# Computational Models of Behavior, part 2

How to fit reinforcement learning models to behavioral data using hierarchical Bayesian inference

Cover image credit: geralt from Pixabay

►Computational Models of Behavior, part 1: MLE

## Recap on the Previous Part

In the previous part we saw an example of fitting a model to behavioral data using maximum likelihood estimation (MLE). The original data set was artificially generated using the modification of a Q-learning model (Seymour et al., 20121) for a 4-armed bandit paradigm, where each option had a unique probability of reward and punishment. We went over model comparison, model validation, and how to finally answer a research question using the fitted parameters. We have also discussed that MLE comes with its limitations, such as the possibility that the algorithm will be stuck at the local minimum, meaning that the fitted parameters may not be optimal.

In this part we are going to look at another approach, Bayesian inference. And particular we will use the hBayesDM: hierarchical Bayesian modeling of Decision-Making tasks package (Ahn et al, 20172), which was built on top of the RStan interface (Stan Development Team, 20203) for Bayesian data analysis. We are going to use the same data set and will try to answer the same question: “Does treatment affect humans’ reward sensitivity and the learning rate for a positive outcome?".
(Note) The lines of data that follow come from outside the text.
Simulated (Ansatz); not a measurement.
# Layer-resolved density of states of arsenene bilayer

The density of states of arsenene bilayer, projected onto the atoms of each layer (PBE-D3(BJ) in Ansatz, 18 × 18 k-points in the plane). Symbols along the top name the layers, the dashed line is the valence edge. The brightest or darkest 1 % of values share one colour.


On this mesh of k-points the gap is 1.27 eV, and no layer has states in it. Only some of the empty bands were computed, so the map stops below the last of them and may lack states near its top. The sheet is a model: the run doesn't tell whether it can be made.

Even though there is a Python version of hBayesDM package, we will do it in R, since I personally prefer to perform “hardcore statistical analysis” in R.

And once again, these posts have been designed to show an example of how to fit the models. Reader can refer to Gelman et al. (2013)4 for the in-depth overview of Bayesian inference.

Objectives:

1. How to answer research questions using modeling.
2. How to fit reinforcement learning (RL) models to behavioral data using Bayesian inference.
3. How to compare models and choose the best fitting one.
4. Compassion of MLE and Bayesian inference results.

Just to remind ourselves, that’s how the initial data set and the distribution of true parameters (which have been used to generate the data) look like:

Code

library(hBayesDM)
library(tidyverse)
library(knitr)
library(kableExtra)
library(gridExtra)
library(grid)

agent_data <- read.csv("agent_data.csv", sep = ",")
true_params <- read.csv("true_params.csv", sep = ",")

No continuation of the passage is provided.